Statisticians are sometimes interested in comparing two (or more) models, with respect to their relative support by a particular dataset. This may be in order to select the best model to use for inference, or to weight models so that they can be averaged for use in multimodel inference.

The Bayes factor is a good choice when comparing two arbitrary models, and the parameters of those models have been estimated. Bayes factors are simply ratios of *marginal* likelihoods for competing models:

$$ \text{BF}_{i,j} = \frac{L(Y \mid M_i)}{L(Y \mid M_j)} = \frac{\int L(Y \mid M_i,\theta_i)p(\mid \theta_i \mid M_i)d\theta}{\int L(Y \mid M_j,\theta_j)p(\theta_j \mid M_j)d\theta} $$

While passingly similar to likelihood ratios, Bayes factors are calculated using likelihoods that have been integrated with respect to the unknown parameters. In contrast, likelihood ratios are calculated based on the maximum likelihood values of the parameters. This is an important difference, which makes Bayes factors a more effective means of comparing models, since it takes into account parametric uncertainty; likelihood ratios ignore this uncertainty. In addition, unlike likelihood ratios, the two models need not be nested. In other words, one model does not have to be a special case of the other.

Bayes factors are called Bayes factors because they are used in a Bayesian context by updating prior odds with information from data.

Posterior odds = Bayes factor x Prior odds

Hence, they represent the evidence in the data for changing the prior odds of one model over another. It is this interpretation as a measure of evidence that makes the Bayes factor a compelling choice for model selection.

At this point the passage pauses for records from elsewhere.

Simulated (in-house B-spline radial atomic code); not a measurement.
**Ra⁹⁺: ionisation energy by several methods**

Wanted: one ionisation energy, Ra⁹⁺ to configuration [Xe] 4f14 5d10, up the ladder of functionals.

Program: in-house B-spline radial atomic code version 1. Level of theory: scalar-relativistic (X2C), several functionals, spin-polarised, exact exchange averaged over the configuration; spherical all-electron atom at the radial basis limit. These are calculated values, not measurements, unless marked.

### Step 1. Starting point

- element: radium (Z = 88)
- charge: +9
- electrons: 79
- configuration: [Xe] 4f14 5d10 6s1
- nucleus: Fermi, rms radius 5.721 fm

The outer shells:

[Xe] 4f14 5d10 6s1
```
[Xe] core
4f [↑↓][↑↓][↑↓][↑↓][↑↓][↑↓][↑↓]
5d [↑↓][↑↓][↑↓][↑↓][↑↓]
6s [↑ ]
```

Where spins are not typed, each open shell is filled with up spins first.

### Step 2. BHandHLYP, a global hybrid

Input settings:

One of the obstacles to the wider use of Bayes factors is the difficulty associated with calculating them. While likelihood ratios can be obtained simply by the use of MLEs for all model parameters, Bayes factors require the integration over all unknown model parameters. Hence, for most interesting models Markov chain Monte Carlo (MCMC) is the easiest way to obtain Bayes factors.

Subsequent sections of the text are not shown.